But the defense counsel argued he has a mental illness and urged jurors to show clemency, an appeal apparently heeded by at least one of the panel of nine women and three men.
On each of the 12 murder counts that could have merited the death penalty, the jury said in a statement read to the court: “We do not have a unanimous final sentencing verdict on this count.”
District Judge Carlos Samour thanked jurors for their service and set Aug. 24 to 26 as the dates for Holmes’s formal sentencing.
Holmes attacked the packed premiere of “The Dark Knight Rises” at the Century 16 theater in Aurora on July 20, 2012, spraying bullets into the dark auditorium.
Clad in body armor and with peculiar dyed-orange hair, he fired hundreds of rounds before police halted a spree that left 12 people dead, including a six-yearold child.
Three years later, in July of this year, he was convicted on 165 charges, the jury rejecting the defense’s argument that he was not guilty because of his mental illness.
Robert Sullivan, grandfather of the youngest victim, Veronica Moser-Sullivan, criticized the jury.
“They didn’t buy his sanity ... and then they bailed at the end. No, I’m sorry,” Sullivan said. “It’s not justice. Our loved ones are still gone.”
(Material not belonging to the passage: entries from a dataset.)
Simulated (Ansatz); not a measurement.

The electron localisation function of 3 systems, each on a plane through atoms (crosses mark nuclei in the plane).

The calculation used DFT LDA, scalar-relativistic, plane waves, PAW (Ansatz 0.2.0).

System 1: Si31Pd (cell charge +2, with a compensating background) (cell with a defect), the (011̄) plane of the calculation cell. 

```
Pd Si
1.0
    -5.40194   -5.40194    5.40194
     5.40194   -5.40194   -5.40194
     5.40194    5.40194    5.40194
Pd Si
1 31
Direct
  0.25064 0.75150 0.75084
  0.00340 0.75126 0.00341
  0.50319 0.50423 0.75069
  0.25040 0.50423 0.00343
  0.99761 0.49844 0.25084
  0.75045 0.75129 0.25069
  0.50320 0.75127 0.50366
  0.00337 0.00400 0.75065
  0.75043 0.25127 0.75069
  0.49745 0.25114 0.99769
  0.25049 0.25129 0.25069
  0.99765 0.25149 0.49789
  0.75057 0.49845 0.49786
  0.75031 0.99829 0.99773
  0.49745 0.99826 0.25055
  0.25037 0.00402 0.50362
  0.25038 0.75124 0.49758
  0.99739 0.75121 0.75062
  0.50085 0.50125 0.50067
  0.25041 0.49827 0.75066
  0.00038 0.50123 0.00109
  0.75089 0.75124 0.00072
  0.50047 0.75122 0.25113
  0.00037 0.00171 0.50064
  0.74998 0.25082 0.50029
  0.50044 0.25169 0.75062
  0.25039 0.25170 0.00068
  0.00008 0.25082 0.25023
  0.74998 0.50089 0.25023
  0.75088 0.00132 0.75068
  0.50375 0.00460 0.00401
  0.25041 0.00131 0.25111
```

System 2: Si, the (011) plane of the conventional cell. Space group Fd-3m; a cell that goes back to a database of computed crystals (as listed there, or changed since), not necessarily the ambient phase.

The prosecution had argued that Holmes should be executed through lethal injection.
“He picked the time, manner and method of their deaths. Does he deserve a life sentence for that?” District Attorney George Brauchler said in his closing arguments Thursday. “This is about justice.” But Assistant Public Defender Tamar Brady disagreed, arguing before the jurors began their deliberations that “justice without mercy is raw vengeance.”